Kirsty Peake: I ride past here every day, so I come up here
with the horse to meet friends to go riding. And when I come past, I always
notice that there are flowers on the grave. And even when it’s really bad
weather there’s always flowers on the grave, or greenery or something local.
And I speak to people and they’re not putting the flowers on.
Geanor Williams, local historian: During the summer I come
here very very often and there’s always fresh flowers here.
Narrator: Gina Williams is a local historian who’s looked
into the background of many of the stories of Dartmoor, including the story of
Kitty Jay.
Geanor: She was an orphan girl who took work at a nearby
farm called [Carna?] and she became pregnant and hung herself, because there
was so much stigma attached to it. And she was buried at this crosswise.

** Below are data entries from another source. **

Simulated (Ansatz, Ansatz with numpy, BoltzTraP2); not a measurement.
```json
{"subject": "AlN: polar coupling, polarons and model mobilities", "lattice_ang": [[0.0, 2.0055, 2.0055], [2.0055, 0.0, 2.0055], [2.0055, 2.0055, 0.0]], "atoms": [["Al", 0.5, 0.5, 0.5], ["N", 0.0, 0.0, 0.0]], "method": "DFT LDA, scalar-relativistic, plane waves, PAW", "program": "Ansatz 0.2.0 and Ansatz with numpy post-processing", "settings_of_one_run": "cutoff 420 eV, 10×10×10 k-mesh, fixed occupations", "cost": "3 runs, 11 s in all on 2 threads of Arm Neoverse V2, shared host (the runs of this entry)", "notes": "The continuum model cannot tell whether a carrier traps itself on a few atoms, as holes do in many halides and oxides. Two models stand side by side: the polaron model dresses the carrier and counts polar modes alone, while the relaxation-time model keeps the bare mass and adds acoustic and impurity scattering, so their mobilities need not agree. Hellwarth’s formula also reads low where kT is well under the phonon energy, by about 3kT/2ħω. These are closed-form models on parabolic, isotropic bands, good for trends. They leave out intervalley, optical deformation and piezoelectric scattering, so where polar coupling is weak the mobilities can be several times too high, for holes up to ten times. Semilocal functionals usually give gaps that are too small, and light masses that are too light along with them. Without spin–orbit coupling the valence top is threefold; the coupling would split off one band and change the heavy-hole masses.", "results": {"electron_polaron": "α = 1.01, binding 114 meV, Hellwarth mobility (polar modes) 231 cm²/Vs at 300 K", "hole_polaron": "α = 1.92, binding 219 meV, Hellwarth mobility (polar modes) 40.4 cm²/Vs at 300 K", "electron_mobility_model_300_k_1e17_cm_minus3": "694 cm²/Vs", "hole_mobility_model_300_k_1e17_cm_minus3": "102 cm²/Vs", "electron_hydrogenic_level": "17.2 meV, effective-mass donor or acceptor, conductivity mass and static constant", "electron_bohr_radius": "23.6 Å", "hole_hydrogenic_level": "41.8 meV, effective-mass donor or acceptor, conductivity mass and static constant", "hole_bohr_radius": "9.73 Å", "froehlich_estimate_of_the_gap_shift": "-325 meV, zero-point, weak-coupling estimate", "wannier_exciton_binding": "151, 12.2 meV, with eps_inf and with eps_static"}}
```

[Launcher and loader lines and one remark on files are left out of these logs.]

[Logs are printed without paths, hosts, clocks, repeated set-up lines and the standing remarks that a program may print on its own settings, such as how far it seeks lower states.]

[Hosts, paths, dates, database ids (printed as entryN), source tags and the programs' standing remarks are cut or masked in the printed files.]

Because they believed then that the devil couldn’t get at her soul.
Kirsty Peake: Well James Bryant, who had the land round here
in the 1850s, 60s, he in fact had the grave opened to check, and did in fact
find the bones of a young woman. And it’s he who had the grave made as it is
now, putting in headstones and footstones. And since then, the flowers have
appeared, always.
Narrator: Over the years the mystery of the flowers has
inspired many people to spend a vigil at the grave, to see where the flowers
come from. But with no very conclusive result.
Geanor: Some time ago some scouts camped here and erm, they
watched all night, or so they said. They never saw anybody or heard anything.
And when they got up in the morning, there were fresh flowers on the grave.
Narrator: We asked John Parker to visit Jay’s Grave to see
if he could shed any light on the mystery, both on her death and the perennial
flowers.
John: To pick up a vibration, what is here, and what can be
seen. Here lies a young lady between 16 and 22 years old as I look at her. And
she is laid out in this direction, pointing due east. [He waves his hand about
over the grave]. From this, I pick up a vibration of very very sad. But there’s
not one human remains here but two. One of a baby, very very small.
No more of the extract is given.